Length of stay: 1 day
Visited: March 2021
Holland Landing Prairie Provincial Nature Reserve protects one of the few remaining remnant patches of tallgrass prairie in Ontario. It is located in the Town of East Gwillimbury, just south of Lake Simcoe and is situated on deep sand and silt deposits of the prehistoric Lake Algonquin that existed at the time of the last ice age. Holland Landing Prairie is a non-operating park, so there are no visitor facilities or services provided, but it does have a small network of trails through the forest for hiking or cross-country skiing.
We were a bit tired from our hike through Short (more like mud) Hills Provincial Park the day before, so today we decided to take it easy and go for a short hike. We drove Holland Landing Prairie, which is about 40 minutes north of Toronto. The boundary of the park is fenced, but there are a few access points which allow entry. When we plugged the address into Google Maps, it took us to an access point on Maple Street, however, there was a sign here to indicate that visitors should park along Cedar Street instead.
We turned around, and drove to Cedar Street to park the car. There are a couple of access points along this street. We parked behind one other car that was here and bundled up. While the temperature was slightly above freezing, it was quite blustery outside.
Near the access point, there was a sign that provided more detail about the sensitive ecosystem. The nature reserve consists of 34 hectares and protects rare tallgrass prairie and endangered butternut trees. Tallgrass prairie was once common from Ontario to Manitoba, but today less than 1% of it remains. It needs sun and regular fires to survive. While much of Holland Landing Prairie contains red pine, there are plans to restore the native prairie ecosystem. Planted trees are now being thinned and small controlled burns are conducted annually.
There is no map of the trail system either in the nature reserve or online and the trails themselves aren’t marked. So navigation was a bit tricky, but it’s a relatively small park so it was kind of hard to get lost.
While there is no longer any snow in Toronto, we were surprised to find snow here. The trails themselves were quite icy, something we weren’t prepared for. But luckily it’s a small network of trails and the ground is relatively flat. Besides, the snow and ice did help get rid of some of the mud that was caked on our boots from the day before.
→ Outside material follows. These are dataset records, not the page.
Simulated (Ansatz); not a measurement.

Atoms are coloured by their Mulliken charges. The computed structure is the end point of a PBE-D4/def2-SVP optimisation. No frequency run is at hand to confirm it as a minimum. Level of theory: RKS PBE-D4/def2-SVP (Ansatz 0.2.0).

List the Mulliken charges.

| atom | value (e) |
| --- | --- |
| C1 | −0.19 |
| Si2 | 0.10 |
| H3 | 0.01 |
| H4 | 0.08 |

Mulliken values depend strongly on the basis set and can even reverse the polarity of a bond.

The trail winds through the forest and crosses an open sand pit. Some of the snow had melted here exposing the sandy soil underneath. We continued to wander through the forest, slipping and sliding along the icy trails. In no time we were back at the access point on Cedar Street.
While Holland Landing Prairie Provincial Nature Reserve is a relatively small park (with a long name), it was nice to visit and learn more about its prairie ecosystem.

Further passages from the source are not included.